Party wall of woman’s home ‘completely exposed’ after neighbours demolished house, court told
Posted on 1st June 2022 at 20:31
Next-door neighbours did not have planning permission to demolish the entirety of their house, High Court hears
The party wall of an elderly woman’s home is exposed to the elements after her next-door neighbours demolished the entirety of their semi-detached property without proper planning permission, the High Court has heard.
Through her son, the woman has sued the owners of the adjoining four-bedroom house over what she claims is unauthorised development that is causing damage to her property.
The woman no longer lives in her house since she moved to a nursing home, the court heard.

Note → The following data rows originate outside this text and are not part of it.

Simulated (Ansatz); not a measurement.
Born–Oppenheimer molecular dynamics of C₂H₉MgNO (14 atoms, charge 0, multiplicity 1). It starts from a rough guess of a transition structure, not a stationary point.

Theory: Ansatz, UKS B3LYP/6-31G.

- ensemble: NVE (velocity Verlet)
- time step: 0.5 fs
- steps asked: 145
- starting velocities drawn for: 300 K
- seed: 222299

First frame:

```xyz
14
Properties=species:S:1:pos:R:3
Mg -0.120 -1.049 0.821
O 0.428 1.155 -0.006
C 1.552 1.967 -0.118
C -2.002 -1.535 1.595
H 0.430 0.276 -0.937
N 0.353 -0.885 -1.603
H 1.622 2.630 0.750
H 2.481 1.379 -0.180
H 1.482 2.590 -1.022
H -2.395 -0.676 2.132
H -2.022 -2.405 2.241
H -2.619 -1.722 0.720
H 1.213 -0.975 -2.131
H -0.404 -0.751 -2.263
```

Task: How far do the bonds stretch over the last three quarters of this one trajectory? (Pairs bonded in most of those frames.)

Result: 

Her counsel, Eoin Clifford SC, with Mark O’Connell BL, said the neighbours at the adjoining property obtained two previous planning permissions to carry out other works, including the demolition of a single-storey rear extension to the property. However, this “did not provide for demolition of the entire property”, which allegedly occurred last December, and has left his client’s party wall - the wall shared between neighbours - “completely exposed”, he told the High Court on Wednesday.
Prior to this the neighbours had a good rapport, but relations have since broken down, said Mr Clifford.
An engineer who inspected the premises said in a report that he believed the demolition was not authorised and was, therefore, unlawful. There is a strong likelihood it has caused “significant structural damage” to the woman’s adjoining home, he said.
The engineer said he observed cracks on the front and back walls of the woman’s property, as well as cracks around windows, indoor ceilings, and party wall.
From a return visit earlier this week, the engineer said he saw that the party wall has been exposed to the elements since last December without being coated with external plaster.
A comprehensive survey of the party wall and assessment of the extent of damage to the structure of the woman’s home is required, he said.
Observing photos of the dwelling, Mr Justice Charles Meenan said it appeared the whole house had been effectively demolished. It seems “on its face” this was not permitted, he said.
He noted he was dealing with the matter on an ex-parte basis, so the respondents were not present to counter the claims.
He granted an injunction restraining the respondents from carrying out continued works at the next-door site pending further order of the court.
The matter will return later this month.